Should any of them take your fancy, do bear in mind that it's always wise to thoroughly research a stock before committing your own cash, and that prices can fall as well as rise. We're also probably due a bad year, but nonetheless, here is the 2014 Ten to Follow ...
The first is a gamble: Ladbrokes (178.9p). With three profit warnings, question marks over chief executive Richard Glynn and poor sporting results to boot, 2013 has been a year to forget for the UK's second-biggest bookie. The shares started the year at 200.5p and are now more than 10% off as the firm's poor online and smartphone offering left it stranded in the stalls.
But things are looking up. Ladbrokes signed a deal with software firm Playtech to use the Israeli firm's slick mobile platform, relaunching on iPhones and android early last month. Meanwhile its stores are still sucking in the punters.
Results have to turn in the bookies' favour sooner or later and it's a World Cup summer as well. This counts as a recovery play.
There's not much to love about Man Group (85p). It is, after all, a hedge fund manager. And it hasn't been a very good one in recent times. Good news has been in short supply at the troubled company. However, it did manage to post its first quarterly inflows in two years during the third quarter, stopping a seemingly irreversible decline.

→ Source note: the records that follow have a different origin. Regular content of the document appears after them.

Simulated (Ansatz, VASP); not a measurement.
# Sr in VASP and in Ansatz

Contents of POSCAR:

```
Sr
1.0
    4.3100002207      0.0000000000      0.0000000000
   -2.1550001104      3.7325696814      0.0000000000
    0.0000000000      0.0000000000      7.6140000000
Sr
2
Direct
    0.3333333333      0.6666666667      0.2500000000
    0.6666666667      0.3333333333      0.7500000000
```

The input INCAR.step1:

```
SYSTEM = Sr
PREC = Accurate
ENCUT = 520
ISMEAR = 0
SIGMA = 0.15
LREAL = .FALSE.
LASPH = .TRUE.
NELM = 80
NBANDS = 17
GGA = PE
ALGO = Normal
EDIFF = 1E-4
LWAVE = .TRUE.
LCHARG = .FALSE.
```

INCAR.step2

Man Group's shares fell again last year but expect a better performance in 2014 as new boss Manny Roman and his team continue to cut costs and restructure.
This leaves the former FTSE 100 darling in an interesting place – with one non-executive recently admitting that the company will either be "sorted or sold" over the next few months. Expect the shares to rise in 2014 as a result.
Another recovery play is Genus (1297p). The growth in the number of people living in cities and demanding more meat and dairy products ensures that long-term prospects for the bull-sperm producer and piglet breeder should be rosy.
On to the smaller companies that can: Aim-listed Good Energy (229p) is a company we could find few faults with. It's the only UK supplier that gets all its energy from renewable sources (some it generates itself and the rest it buys from other small generators).
A recent corporate bond issue was so popular that they had to put a £15m cap on it.
Another small fry that we think could grow is software developer Fusionex (385p) which produces business intelligence software. It has been winning business like crazy, and putting the frighteners on some of the IT industry's big guns.
Broker Panmure has already been swooning over its future commercial prospects.
With these representing risky plays, we need a little ballast. Severn Trent (1705p) can provide it. Back in the summer a consortium of investors, including the Kuwaiti Investment Authority and Canada's Borealis Investments, reckoned it was worth more than £21 a share, and given it's now trading below £17 it could be worth a look.
The highly regarded Liv Garfield, who has experience of dealing with regulators in her current role at BT, is also set to take the helm of the blue-chip water group this spring.
Government contractor Babcock International (1355p) ought to be another fairly safe bet. It entered 2013 with its shares valued at around a tenner a pop: the stock exits at closer to £13. Expect another big rise for this FTSE 100 favourite in 2014, as Babcock continues to pick up work from one of its great rivals, the reputationally challenged, scandal-scarred Serco.
IG Group (616p) has given its investors a rocky ride of late, and its really stunning growth may be behind it. All the same, I like the company because when the economy improves its punters feel more confident about trading.
It isn't looking all that pricey at 15.6 times earnings for the year to the end of May 2014 falling to 14 times. And the yield is nearly 4%.
We've always been a little wary of airlines but IAG (401.4p) under Willie Walsh has been delivering. Now huge costs have been swept out of Iberian, both it and BA plus budget carrier Vueling look set to fly higher with global economic recovery.
What may cause it a few problems is if fuel prices start to rise.
In case they do, tuck away some Shell (2280p), with a dividend yield of nearly 5%. With lots of cash and able to afford to gobble up minnows with interesting exploration rights, Shell is as good a place as any to get exposure to resources.